Most British Catholics now back abortion, according to a new census which shows a dramatic shift in Christians' social views.
For the first time a majority of Catholics – who typically hold to conservative views on issues of life and death – agreed 'the law should allow an abortion if the woman decides . . . she does not wish to have a child'.
It comes after Jacob Rees-Mogg, tipped to be a contender for leader of the Conservative Party, explained his staunch opposition to same-sex marriage and abortion by saying he followed the teachings of the Catholic Church.
The 2016 British Social Attitudes survey showed an increase in support for abortion among Catholics rise from 39 per cent when the question was last asked in 2012 in 61 per cent last year. The level of approval is only slightly lower than among those with no religion – 70 per cent of who back abortion according to the same survey.
The sudden rise comes after British Catholics views on abortion had remained relatively steady over the previous 30 years with the same poll in 1985 finding 33 per cent said a woman has a right to have an abortion.
In 1985 the proportion of those with no religion who backed abortion was 57 per cent after a significant shift in both the law and public perception following the 1967 Abortion Act that made termination permissible in certain circumstances.

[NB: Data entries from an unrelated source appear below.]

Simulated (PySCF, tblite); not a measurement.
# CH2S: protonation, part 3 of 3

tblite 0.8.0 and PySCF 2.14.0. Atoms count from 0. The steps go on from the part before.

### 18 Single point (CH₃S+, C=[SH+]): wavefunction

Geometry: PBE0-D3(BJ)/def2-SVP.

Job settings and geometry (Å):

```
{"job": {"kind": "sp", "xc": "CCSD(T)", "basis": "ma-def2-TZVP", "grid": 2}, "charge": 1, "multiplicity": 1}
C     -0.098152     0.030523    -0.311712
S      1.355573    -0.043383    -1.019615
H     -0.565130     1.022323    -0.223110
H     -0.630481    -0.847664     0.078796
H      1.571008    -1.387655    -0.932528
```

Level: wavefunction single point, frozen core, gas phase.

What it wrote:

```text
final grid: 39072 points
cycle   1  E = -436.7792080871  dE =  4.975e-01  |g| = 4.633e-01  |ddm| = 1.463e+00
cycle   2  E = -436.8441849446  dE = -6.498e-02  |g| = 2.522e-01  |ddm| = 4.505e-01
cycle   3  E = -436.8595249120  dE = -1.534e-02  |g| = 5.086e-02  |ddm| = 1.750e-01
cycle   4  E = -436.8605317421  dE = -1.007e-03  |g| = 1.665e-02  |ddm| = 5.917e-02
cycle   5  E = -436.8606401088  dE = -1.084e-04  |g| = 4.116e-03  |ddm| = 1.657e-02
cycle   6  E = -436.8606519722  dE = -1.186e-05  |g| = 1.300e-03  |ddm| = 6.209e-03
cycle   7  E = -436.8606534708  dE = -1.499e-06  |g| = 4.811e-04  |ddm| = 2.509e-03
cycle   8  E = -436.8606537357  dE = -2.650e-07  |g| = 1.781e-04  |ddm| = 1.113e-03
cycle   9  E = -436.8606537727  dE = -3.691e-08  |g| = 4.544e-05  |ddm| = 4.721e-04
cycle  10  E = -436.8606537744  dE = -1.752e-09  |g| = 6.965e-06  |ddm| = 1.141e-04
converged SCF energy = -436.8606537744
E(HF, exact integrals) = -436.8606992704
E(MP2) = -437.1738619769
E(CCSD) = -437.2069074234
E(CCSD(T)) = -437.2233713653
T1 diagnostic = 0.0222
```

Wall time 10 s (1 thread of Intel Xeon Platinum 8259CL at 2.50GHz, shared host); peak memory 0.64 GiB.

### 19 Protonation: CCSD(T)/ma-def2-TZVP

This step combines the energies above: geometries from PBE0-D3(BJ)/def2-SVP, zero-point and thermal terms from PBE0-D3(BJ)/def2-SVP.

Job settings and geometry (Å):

The survey also found a majority of Anglicans saying gay relationships were 'not wrong at all' for the first time. The same study found a 50-50 split in 2015 with support among those of no religion at 76 per cent.
Meanwhile support for gay couples among Catholics continues to rise with 62 per cent backing same-sex relationships after crossing the 50 per cent marker in 2013.
However the official position of the Catholic Church remains resolutely opposed to both abortion and gay marriage and the Church of England has promised a more welcoming attitude to gay people but has offered no change to its stance against same-sex weddings.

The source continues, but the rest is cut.